What’s the difference between a speech and a salad bar?

I’m a big fan of Dorie Clark’s. I’ve worked with her, I’ve recommended her to clients. A more brilliant marketing and business strategist you could not find. And she gives a good speech, which may explain why she gives so many of them.

But…

I’ve got to disagree with her recent Harvard Business Review piece, “How to Give the Same Talk to Different Audiences.”

She advises speakers:

…it can be helpful to envision the sections of your speech as “modules” that you can shift and reshuffle as needed.

That advice needs to come with a warning label. Because you can’t just rearrange a speech, not without making other adjustments.

You can’t order a speech à la carte

A great speech hangs together from beginning to end – like a tasting menu at a three-star Michelin restaurant. Ask for the asparagus after dessert and you ruin the flow of the meal.

I’m not saying you can’t rearrange the elements of your speech. But if it’s a well-constructed speech, A transitions to B, which builds to C.

In other words, you’re telling a story—that’s what people will remember from your speech, the story you tell. And of course that story needs to contain these “modules” of ideas you want to convey. And you can’t just reshuffle parts of a story like it’s a deck of cards.

Avoid the word-salad bar

I once wrote for an executive – and seriously, once was more than enough for me – who treated his speeches like a salad bar. He wasn’t looking for a speech so much as a mise en place, the chopped-up veggies and other ingredients a chef keeps handy so she has everything she needs to assemble a dish.

This executive expected the “writer” to present him not with a well thought-out speech, not with a story that built to a crescendo of anticipation, with the audience hanging on his every word.

a speech is not a saladNope, this executive wanted four buckets of words: one with options for his opening, one containing several stories he enjoyed telling, a third with assorted facts, and a final bucket with an array of inspirational quotes for the closing.

That’s not a speech; it’s a word-salad bar. When he stepped onstage to deliver his remarks, he would choose one piece from each bucket—whichever piece struck his fancy.

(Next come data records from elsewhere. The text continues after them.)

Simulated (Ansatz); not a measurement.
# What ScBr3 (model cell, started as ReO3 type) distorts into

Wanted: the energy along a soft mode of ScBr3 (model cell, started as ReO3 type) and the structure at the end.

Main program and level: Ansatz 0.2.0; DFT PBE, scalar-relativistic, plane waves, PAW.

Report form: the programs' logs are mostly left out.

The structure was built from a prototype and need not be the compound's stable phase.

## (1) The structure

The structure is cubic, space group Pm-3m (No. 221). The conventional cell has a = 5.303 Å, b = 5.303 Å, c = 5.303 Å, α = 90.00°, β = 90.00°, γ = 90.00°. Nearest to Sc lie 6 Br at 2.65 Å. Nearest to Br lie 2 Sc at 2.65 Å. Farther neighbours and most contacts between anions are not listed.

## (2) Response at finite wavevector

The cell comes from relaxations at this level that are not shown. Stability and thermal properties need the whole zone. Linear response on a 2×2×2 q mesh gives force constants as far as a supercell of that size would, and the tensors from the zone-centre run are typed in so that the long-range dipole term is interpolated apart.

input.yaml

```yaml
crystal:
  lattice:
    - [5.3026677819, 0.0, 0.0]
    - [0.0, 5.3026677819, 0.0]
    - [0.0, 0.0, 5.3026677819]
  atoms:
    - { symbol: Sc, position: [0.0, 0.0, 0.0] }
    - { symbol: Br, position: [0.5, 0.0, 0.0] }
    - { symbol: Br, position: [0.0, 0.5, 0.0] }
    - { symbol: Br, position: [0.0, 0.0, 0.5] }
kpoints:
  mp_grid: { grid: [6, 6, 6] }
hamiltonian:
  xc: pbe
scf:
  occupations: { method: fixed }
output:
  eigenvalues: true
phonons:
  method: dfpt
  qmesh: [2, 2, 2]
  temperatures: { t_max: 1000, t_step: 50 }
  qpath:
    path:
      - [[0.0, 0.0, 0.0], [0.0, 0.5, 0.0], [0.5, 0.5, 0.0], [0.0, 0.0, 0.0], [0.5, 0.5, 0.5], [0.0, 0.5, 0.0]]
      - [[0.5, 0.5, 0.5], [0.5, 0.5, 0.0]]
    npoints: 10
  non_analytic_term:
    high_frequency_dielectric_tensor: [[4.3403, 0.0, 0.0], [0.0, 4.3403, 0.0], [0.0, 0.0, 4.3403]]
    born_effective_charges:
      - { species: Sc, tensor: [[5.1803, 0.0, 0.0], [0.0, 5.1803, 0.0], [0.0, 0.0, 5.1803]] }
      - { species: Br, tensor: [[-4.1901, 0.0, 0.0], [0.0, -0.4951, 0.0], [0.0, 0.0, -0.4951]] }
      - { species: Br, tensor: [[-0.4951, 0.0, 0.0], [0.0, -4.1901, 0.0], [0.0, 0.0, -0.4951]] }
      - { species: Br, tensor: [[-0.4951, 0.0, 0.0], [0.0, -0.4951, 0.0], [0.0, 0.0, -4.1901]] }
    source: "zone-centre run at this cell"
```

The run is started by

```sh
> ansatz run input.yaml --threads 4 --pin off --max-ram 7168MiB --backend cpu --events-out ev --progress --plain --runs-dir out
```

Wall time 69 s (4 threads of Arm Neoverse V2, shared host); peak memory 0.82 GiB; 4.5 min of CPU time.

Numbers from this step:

Now, I’m sure that’s not the kind of modular construction Dorie had in mind when she wrote the HBR piece. Dorie is a fine writer. When she moves chunks of a speech around, I’m sure she ties them together thematically; I’m sure she’s careful to make sure she’s still telling a coherent story.

But I worry that her readers might not understand the importance of the connective tissue that holds a speech together.